I recall Zachary Vex saying that it was quite possible to "blow up an amp" by diming and cascading both channels of his 'Super Duper' booster ped, which contains two "Super Hard On" circuits, one channel of which has a master. However, Z's a character, and it's tough to say whether he was being dead serious or spoofing a bit. I have that pedal, and have never found the practical need to dime all three of the knobs (the master for the one channel is the key player, as to practicality).

I do use dual boosts fairly regularly. Sometimes I set up two different volume bumps (always low to moderate gain) above the volume of the base rig, and sometimes I feed one boost into the other to promote more gain, saturation, and sustain. I've also used dual boosts with different EQ characters in a variety of ways - boost with more high end after a boost with more of an inherent mids character, and vice versa, and etc. Anytime I use multiple boosts, at least one of them has controls for both pre-gain and post-gain (master); this way, you can get "the tones" and still deal with practicality (and not put undue stress on the front end of a tuber).
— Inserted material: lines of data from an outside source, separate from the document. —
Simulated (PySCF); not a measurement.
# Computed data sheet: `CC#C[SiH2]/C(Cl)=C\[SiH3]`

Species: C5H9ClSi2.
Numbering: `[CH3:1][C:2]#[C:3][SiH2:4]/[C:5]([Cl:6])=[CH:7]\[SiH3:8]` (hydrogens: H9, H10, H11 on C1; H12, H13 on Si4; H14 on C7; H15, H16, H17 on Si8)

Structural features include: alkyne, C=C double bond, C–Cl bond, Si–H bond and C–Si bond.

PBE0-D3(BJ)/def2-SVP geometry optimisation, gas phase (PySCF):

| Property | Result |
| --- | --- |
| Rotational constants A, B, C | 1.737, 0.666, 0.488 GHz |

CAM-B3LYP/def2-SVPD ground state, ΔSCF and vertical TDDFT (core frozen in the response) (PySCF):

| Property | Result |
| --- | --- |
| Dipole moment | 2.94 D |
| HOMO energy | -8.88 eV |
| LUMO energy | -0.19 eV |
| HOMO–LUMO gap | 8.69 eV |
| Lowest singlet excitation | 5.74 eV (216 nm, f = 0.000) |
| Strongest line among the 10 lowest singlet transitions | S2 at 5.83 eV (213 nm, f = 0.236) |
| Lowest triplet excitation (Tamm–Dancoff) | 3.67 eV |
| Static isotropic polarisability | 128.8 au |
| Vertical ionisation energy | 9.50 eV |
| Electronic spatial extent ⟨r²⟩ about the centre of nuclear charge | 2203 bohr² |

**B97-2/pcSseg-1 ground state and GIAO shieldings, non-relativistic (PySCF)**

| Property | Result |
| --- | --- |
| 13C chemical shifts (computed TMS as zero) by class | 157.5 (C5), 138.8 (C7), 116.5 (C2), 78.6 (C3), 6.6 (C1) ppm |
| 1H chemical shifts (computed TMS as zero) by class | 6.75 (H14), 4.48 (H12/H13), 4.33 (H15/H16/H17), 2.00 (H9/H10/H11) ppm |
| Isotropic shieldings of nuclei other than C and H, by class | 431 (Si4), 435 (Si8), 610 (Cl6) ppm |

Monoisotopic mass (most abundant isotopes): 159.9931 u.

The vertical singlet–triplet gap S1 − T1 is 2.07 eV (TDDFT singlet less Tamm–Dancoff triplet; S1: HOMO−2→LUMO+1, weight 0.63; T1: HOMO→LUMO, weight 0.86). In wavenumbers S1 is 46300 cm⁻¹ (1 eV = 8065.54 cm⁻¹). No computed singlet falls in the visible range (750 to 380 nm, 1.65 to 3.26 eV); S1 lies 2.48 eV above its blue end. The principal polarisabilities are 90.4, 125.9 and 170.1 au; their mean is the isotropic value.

As for pedals after the dimed boosts. What sort of pedals? As mentioned, if you're running that degree of db boost into other gainers (OD's and whatnot), it's mostly going to compress the living snot out of them. As for modulation and delay peds, their inputs are almost certainly going to be noticeably clipped when hit with what you describe, even those that have respectable headroom. I use time-based effects with good headroom after boosts all the time, but they'd come up short with your routing scenario for sure. The only way to be reasonably safe with not clipping input levels of other peds with your heavy duty approach is to place boosts dead last in the chain, before the amp.